Oh Kelly, my heart is aching for you. Your precious, strong, devoted gentleman – it’s so unfair that they have to age so quickly.
He has been my loyal, big sweetheart and stood by my side for over 12 years now, pretecting me with nothing more than his stark beauty and stoic presence.
It’s hard to even consider life without them. Apollo has been your reality for 12 years. What sounds like 12 wonderful years. From that 7 week old little bouncing butterball, the schutzhund work, finding out what his strengths were, the conformation and obedience titles. The long, full life of a protector by your side.
Kelly, there were some very authentic words of wisdom given to me from the remarkably caring folks here. When I questioned the ethics and expressed my difficulty in taking the life of a cherished loved one, they were able to put my torment into perspective at every turn. I now have an entirely new way of looking at this step in the relationship with a spirit that provides unconditional love.
His whole back end sways when he walks and sometimes his back legs just give out and he falls when he is just trying to stand; his back end is atrophied and his back feet are scared and bleed if he walks; He literally chews on his back feet- supposedly from the discomfort???
Their bodies grow old and their life becomes more pain than pleasure. Connie told me that she never regretted acting, perhaps a day or two early, but has regretted putting it off. I feel that, for selfish reasons, I did prolong the inevitable. It was painful for him, horrendous for me to watch and made justifying my actions (inactions) that much harder to come to terms with. I deeply regret this and he suffered because of it. We have the ability to alleviate this for them, with a gift, that I so desperately want to believe, makes them whole again.
Im wondering if I just dont want to hear it...cuz I really dont.
I need for him to die with dignity...but how do I know when that is??
I didn’t want to hear it either. He was my dog and he wasn’t going anywhere until I was good and ready. But I was never going to be ready and nothing can ever prepare you for this loss. But we do need to hear it and we need to be open to their communication and we must listen to them.
There isn’t much dignity in an atrophied rear end. Chewing on scarred and bleeding feet can’t be any fun. Your regal, dignified Apollo is now having to police the fun times rather than participating in them.

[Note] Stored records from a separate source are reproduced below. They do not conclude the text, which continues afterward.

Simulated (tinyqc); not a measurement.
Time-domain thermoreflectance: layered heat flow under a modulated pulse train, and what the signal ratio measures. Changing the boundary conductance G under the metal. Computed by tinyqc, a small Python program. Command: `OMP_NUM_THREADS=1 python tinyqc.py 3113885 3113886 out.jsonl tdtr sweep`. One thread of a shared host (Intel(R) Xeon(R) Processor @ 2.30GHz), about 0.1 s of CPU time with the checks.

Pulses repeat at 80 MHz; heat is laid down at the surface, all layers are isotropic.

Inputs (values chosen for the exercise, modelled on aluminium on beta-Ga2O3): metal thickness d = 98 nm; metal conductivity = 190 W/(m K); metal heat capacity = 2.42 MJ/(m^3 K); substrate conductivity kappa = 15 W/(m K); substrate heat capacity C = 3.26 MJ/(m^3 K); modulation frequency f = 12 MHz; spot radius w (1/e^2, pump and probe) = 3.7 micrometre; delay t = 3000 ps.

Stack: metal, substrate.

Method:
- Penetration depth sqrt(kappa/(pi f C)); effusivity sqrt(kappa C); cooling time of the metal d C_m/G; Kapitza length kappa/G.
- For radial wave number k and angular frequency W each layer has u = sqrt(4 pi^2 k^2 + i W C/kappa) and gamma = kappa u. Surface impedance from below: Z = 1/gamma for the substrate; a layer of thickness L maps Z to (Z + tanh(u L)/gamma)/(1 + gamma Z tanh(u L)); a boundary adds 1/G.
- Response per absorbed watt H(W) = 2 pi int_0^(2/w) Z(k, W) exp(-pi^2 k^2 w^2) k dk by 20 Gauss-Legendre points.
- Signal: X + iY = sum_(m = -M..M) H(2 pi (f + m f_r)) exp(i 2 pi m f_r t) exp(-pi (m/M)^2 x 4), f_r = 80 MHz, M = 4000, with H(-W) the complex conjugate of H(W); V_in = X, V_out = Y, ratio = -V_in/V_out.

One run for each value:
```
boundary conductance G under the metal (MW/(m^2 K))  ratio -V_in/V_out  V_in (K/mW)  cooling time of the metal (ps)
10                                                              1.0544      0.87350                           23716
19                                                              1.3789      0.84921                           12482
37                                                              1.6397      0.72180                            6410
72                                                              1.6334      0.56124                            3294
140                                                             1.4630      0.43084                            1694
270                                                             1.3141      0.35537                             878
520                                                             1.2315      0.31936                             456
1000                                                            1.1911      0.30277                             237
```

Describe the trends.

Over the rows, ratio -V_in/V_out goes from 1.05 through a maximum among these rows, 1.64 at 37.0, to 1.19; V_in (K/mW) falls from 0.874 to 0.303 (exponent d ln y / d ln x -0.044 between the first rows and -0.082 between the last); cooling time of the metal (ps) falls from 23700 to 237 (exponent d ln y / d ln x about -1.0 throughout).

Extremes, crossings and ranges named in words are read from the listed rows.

Edward was like that too. He wanted things quiet in the end. We were a great team, he always told me when the young ones were getting too rambunctious and with his help, we taught them some wonderful manners. They still look to his empty spot on the porch when things get a little too active. It’s only me they hear now, but I know their memory of his constant reminders is still strong as ever.
If you are like me and many of the good people here, this will be one of the hardest decisions you’ll ever have to make. But please make the right one, for the sake of Apollo.